Sunday 24 February 2008

Ted Hughes' Letters

I had three good English teachers. The rest were awful, as were perhaps half of the teachers at that posh grammar school. One thing the best did was read the latest stuff, bring it in, read bits to us and make sure it was in the library. I remember being introduced by Neville Newhouse and Dr Oxley to Sartre’s Roads to Freedom trilogy, Durrell’s Alexandria Quartet, Hoggart’s The Uses of Literacy and Vance Packard’s The Hidden Persuaders. Iris Murdoch too, I think.

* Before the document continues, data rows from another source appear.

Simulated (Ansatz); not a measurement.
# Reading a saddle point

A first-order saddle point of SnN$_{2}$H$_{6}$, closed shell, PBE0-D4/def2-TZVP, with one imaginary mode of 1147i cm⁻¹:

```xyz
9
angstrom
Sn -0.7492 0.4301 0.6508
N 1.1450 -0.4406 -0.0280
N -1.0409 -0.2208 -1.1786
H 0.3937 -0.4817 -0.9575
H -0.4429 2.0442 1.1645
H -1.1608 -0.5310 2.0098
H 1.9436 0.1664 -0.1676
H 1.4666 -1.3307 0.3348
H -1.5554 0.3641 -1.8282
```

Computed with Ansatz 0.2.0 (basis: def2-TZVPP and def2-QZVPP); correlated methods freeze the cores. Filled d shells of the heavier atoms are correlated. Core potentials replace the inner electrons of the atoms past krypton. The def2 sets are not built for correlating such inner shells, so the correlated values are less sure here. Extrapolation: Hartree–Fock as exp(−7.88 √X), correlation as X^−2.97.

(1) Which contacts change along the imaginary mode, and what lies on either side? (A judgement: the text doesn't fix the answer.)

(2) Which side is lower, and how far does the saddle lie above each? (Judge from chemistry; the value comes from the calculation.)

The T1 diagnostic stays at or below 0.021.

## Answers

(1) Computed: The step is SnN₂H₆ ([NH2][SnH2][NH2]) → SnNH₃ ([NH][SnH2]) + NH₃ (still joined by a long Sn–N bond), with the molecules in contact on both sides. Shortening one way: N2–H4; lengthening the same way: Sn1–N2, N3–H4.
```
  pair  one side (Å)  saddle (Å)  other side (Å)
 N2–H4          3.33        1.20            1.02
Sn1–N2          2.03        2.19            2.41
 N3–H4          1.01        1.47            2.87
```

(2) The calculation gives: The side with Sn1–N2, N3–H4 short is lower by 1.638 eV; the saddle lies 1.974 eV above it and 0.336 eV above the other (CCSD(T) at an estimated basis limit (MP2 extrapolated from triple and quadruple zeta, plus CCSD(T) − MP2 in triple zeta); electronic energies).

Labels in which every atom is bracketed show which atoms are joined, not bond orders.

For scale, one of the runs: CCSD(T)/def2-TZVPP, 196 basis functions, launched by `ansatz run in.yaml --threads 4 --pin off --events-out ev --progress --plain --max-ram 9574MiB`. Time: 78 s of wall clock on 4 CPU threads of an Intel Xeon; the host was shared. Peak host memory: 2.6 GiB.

If I was that sort of teacher now – which I'd want to be -- I'd be going to town on Letters of Ted Hughes, selected and edited by Christopher Reid, Faber, 756pp, £30 and worth every penny. For those who mainly associate Hughes with Sylvia Plath’s suicide, you get his side of the story, very convincingly, but for me that was a minor interest. (If you’re teaching Plath you’ll need to read the relevant letters.) If you know and like his poetry there’s a mass of stuff about his writing of it; if you don’t know his poetry, you’ll want to after reading the letters.

The stuff about his wild boyhood is fascinating (these are letters that include long, long chunks of what could have gone into his autobiography): having vast stretches of fields and woods completely to himself and his brother, apart from the farmers who adopted him, round first Mytholmroyd, then Mexborough, shooting, trapping and fishing.
Gerald, Olwen and Ted Hughes, late 1940s

There’s lots about his relationships with wild animals: they stood for anything that was untouched by culture, which he experienced as restrictive; he tackles head-on the fact that he killed so many of them. Hughes comes across as sympathetic and, unexpectedly for me, funny and playful – some letters are hilarious. He’s also strange: serious believer in astrology and Robert Graves’ theories about the Muse (key book, The White Goddess). Terrific stuff about Shakespeare; Hughes knew several plays by heart (and Yeats’ collected poems).

What would I do with the book as an English teacher?

(1) I'd read passages with the whole class and get them to talk about them. (Older groups, that is: Y10 upwards. I might give entire long letters to sixth formers to read for homework. But there are also lovely passages about animals, and fishing, that younger students would enjoy.)

(One particular long letter is that to Anne-Lorraine Bujon, starting p621, an account of his development as a poem. It would go better with students who have read a fair bit of Hughes’s poetry, but even without it’s interesting as a poet describing what he had felt he had to do and why at different stages.)

(2) Copy different chunks and give to groups: read this & prepare a presentation that will get the class talking.

Through what I got them to read I would want to convey a sense of what it’s like to be a poet (or at any rate one sort of poet); what poetry is (one version); and what it’s like to be swept away by literature and poetry as an adolescent. For the more academic students, you can track in the letters the stages of Hughes’ poetic development: when he achieved take-off, when he was stuck, false turnings, sterile periods and re-emergences, his own overall sense of his achievements and failures.

Many adolescents will sympathise with Hughes’ determination not to get a proper job and not to waste his life (as he saw it) performing conventional duties. (In the end he had to waste great tracks of time making a living – teaching, readings etc; other time he saw afterwards as a waste – writing prose, working on dramatic productions, farming.)


Hughes is interesting on the teaching of English. (He had a go in a secondary modern school and found the experience ‘salutary’.) He writes to Kenneth Baker, the Secretary of State for Education who introduced the National Curriculum, advocating the practice of memorising poetry and even prose (p546).

Here are a few selections:

University English Departments – the enemies of English

This is a great rant against English academics, 1950s to 1990s, and how they kill any creativity that students bring with them from school -- of which there is plenty, he knows.

The question is: Are university English departments any better now? Has the rot of spurious academicisation and denial of creativity in fact spread downwards, right through the secondary school? Seems to me school is now too often a hostile environment for young people who are seriously drawn to either reading or writing; if they pursue those needs, it's against the grain of English, not with it. Am I right?

Note: Hughes knew all about children's writing from his work as judge of the annual Daily Mirror Children's Writing Competition. Brian Cox wrote the Cox Report on the proposed National Curriculum for English.